Imperfect lead design still lasts 100 years
You would think that leadwork which was 100 years old must have been properly designed and installed to have done its job for so many years.
However when the team from Northwest Lead began work on the refurbishment of the dome of the Birmingham Museum and Art Gallery as part of a £9M refurbishment project, they found that the roof would have lasted even longer but for one critical design fault which had led to the roof eventually failing.
At the top of the main panels cross welts had been used on the aprons which the natural forces of gravity had gradually pulled apart over time, causing stress fractures. Once the splits had formed, it allowed water to run down between the cast concrete dome and the timber substrate supporting the lead, rotting the substrate from below.
“Cross welts should never be used as horizontal joints across a water flow” explained Steve Hempstock, MD of Northwest Lead. “When we installed the new aprons we changed the cross welt design to laps, so that the correct fixing detail could then be used on the undercloak of the lap joint.”
In other areas of identified risk where flat laps had previously been used, the detail was changed to the same as that used for jointing lead DPC’s in masonry perpendicular joints (as shown in the Lead Sheet Manual fig 105 on page 51)
In all some 14 tonnes of sand cast sheet supplied by CEL in codes 6,7,8 and 9 were used on the project, together with a small amount of BLM rolled lead sheet fitted to the cornices at the bottom of the dome. Whilst some design changes were made, such as the horizontal welts and flat laps, other unusual features of the original installation were retained, especially the use of inverted welts to the main panels giving the effect of an uninterrupted smooth finish which was particularly pleasing to the eye.
The skills and expertise of the Northwest Lead team were fully put to the test in bossing the cupola crown out of one piece of sheet and the fact that there was not one piece of straight lead featured on the dome.
The dome was formed of a concrete cast of the basic profile, overlaid with timber, built up to its finished thickness by using three overlapping laminations and the timber substrate itself was a remarkable example of carpentry and joinery work.
“This project needed a very knowledgeable team” said Steve Hempstock “and the three leadworkers we used under Project Manager Paul Hempstock had some 56 years experience between them”.
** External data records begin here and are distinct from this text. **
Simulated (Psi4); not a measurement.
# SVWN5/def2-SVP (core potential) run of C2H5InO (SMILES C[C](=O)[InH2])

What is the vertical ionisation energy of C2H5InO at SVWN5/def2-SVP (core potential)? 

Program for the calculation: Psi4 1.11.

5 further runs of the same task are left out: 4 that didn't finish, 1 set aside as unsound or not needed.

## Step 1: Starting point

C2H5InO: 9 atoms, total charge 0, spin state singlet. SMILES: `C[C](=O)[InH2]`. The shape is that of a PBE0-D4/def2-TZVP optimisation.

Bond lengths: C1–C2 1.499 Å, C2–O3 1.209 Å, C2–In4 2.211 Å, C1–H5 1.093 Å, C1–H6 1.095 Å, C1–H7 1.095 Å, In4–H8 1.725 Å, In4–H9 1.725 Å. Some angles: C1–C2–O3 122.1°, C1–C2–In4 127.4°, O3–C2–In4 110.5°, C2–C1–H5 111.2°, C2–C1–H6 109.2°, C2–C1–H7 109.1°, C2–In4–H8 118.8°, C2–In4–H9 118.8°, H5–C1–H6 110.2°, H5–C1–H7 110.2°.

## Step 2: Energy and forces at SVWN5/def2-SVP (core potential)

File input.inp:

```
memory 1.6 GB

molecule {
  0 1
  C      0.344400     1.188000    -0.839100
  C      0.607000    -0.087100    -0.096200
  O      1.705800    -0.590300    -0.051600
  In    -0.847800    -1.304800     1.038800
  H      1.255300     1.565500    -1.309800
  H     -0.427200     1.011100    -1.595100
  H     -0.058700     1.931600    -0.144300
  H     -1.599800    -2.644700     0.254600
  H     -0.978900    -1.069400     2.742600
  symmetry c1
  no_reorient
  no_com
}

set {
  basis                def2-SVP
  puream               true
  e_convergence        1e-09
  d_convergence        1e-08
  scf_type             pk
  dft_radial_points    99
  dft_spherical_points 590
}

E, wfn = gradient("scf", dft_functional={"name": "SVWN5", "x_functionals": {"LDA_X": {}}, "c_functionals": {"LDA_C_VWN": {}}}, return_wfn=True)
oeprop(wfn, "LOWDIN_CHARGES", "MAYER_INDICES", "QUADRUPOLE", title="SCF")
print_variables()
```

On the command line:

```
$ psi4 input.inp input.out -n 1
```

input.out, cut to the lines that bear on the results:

The benefit of using such experienced craftsmen was highlighted at the Annual LCA Conference, when it was announced that the project had won the prestigious Murdoch Award for Northwest Lead. “A fabulous job” said Dick Murdoch, Chairman of the Awards Panel “which demanded an exceptionally close attention to detail throughout and is a tribute to the experience and professionalism of the team that put the project together”
This was the second time in three years that Northwest Lead have won the Murdoch Award which is sponsored by Associated Lead Mills and is the ultimate accolade for leadwork craftsmanship.